Stan Lee and Jack Kirby’s iconic Black Panther may have taken some major inspiration from an earlier Marvel character, the Panther.
Still a hugely influential superhero today, the creation of the Black Panther is a constant subject of speculation for comic fans, with many fascinated by the process that went into creating such an iconic character. The concept of an African royal moonlighting as a big cat-themed Avenger is certainly a unique one, but nothing is created in a vacuum. In fact, Black Panther, like many of his fellow Marvel heroes, likely owes a part of his legacy to a little-known hero from a bygone era of comic books.
In an interview from 2005 for Alter Ego #104 which touched on Black Panther’s origin, co-creator Stan Lee (who invented T’Challa along with Jack Kirby) recalled: “I think The Phantom… no, The Phantom had a dog… some character had a black panther, and I thought it was so dramatic when I read those stories.” The character he’s possibly referring to here is an obscure Australian knock-off of the Phantom called the Panther from 1957, at the tail end of the pulp hero era. This is bolstered by the fact that a villain with the Panther’s name and appearance was used for one of Marvel’s Western-themed comics, one year before T’Challa’s debut.
Marvel’s Two Gun Kid #77 from 1965 by Al Hartley and Dick Ayers, edited by Stan Lee, was appropriately titled “The Panther Will Get You if You Don’t Watch Out,” and has a very interesting cover image. Despite having completely different backstories, the Panther’s costume in the issue itself is largely the same as that of his Australian counterpart: a panther jumpsuit and mask with the bottom half of the face exposed. However, the Panther’s costume on the cover is unmistakably similar to the one worn by Marvel’s Black Panther; jet black with a panther mask covering the entire face. It is highly unlikely that Black Panther’s debut a year later in 1966 is a mere coincidence.
Adding to the intrigue is what is revealed in Jack Kirby’s original pencil art for Black Panther from his debut in Fantastic Four #52. Unlike the iconic Black Panther suit fans know today, T’Challa’s look was initially much more similar to that of the Panther, with the bottom half of the face still exposed. This design was changed for Black Panther’s actual comic debut.
To complicate matters further is the existence of another golden age hero called the Black Panther from 1941. This Black Panther made exactly one appearance and is so obscure it’s unlikely he has any connection to the hero that shares his name. A more likely influence for T’Challa’s backstory is “Waku, Prince of the Bantu” by Don Rico and Ogden Whitney from Atlas’ Jungle Tales #1. This story of an African prince who avenges his father and battles poachers and pretenders to the throne was, once again, edited by Stan Lee.

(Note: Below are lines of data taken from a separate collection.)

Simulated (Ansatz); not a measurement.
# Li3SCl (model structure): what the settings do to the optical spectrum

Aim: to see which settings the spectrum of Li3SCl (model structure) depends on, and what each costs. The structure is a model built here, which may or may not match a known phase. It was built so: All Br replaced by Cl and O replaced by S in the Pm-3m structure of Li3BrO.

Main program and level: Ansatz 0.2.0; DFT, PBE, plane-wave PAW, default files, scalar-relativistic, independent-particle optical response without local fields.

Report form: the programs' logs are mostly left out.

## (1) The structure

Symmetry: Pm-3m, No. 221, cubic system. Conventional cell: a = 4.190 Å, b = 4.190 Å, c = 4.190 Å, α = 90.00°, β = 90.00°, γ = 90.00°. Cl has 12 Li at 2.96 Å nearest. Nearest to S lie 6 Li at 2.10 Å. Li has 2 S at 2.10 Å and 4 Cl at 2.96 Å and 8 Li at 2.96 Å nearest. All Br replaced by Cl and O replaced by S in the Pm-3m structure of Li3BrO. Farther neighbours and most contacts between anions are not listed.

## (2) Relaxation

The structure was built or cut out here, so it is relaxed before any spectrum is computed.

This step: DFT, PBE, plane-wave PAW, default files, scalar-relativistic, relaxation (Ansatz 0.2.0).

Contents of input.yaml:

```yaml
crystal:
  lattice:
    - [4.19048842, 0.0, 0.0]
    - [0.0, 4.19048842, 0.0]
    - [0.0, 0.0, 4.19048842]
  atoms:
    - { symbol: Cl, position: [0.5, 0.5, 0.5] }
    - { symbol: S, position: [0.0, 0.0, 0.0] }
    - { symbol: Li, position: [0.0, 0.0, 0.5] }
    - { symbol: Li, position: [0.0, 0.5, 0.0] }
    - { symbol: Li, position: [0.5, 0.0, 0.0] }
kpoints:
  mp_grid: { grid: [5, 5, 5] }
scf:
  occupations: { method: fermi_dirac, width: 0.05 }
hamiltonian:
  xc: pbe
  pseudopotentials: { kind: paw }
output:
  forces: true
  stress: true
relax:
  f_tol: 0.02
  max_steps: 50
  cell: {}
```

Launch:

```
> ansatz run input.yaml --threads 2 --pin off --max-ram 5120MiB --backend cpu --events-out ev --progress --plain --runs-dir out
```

Unfortunately the comic books themselves and what little was said in interviews from the past are all anyone has to go on today to understand the creative process that led to Black Panther. Stan Lee and Jack Kirby have sadly passed, and any picture of how their greatest creations came to be will forever contain gaps only they could have filled in. The Panther may not have been a household name, but he and Waku, Prince of the Bantu likely helped inspire one in Marvel’s Black Panther.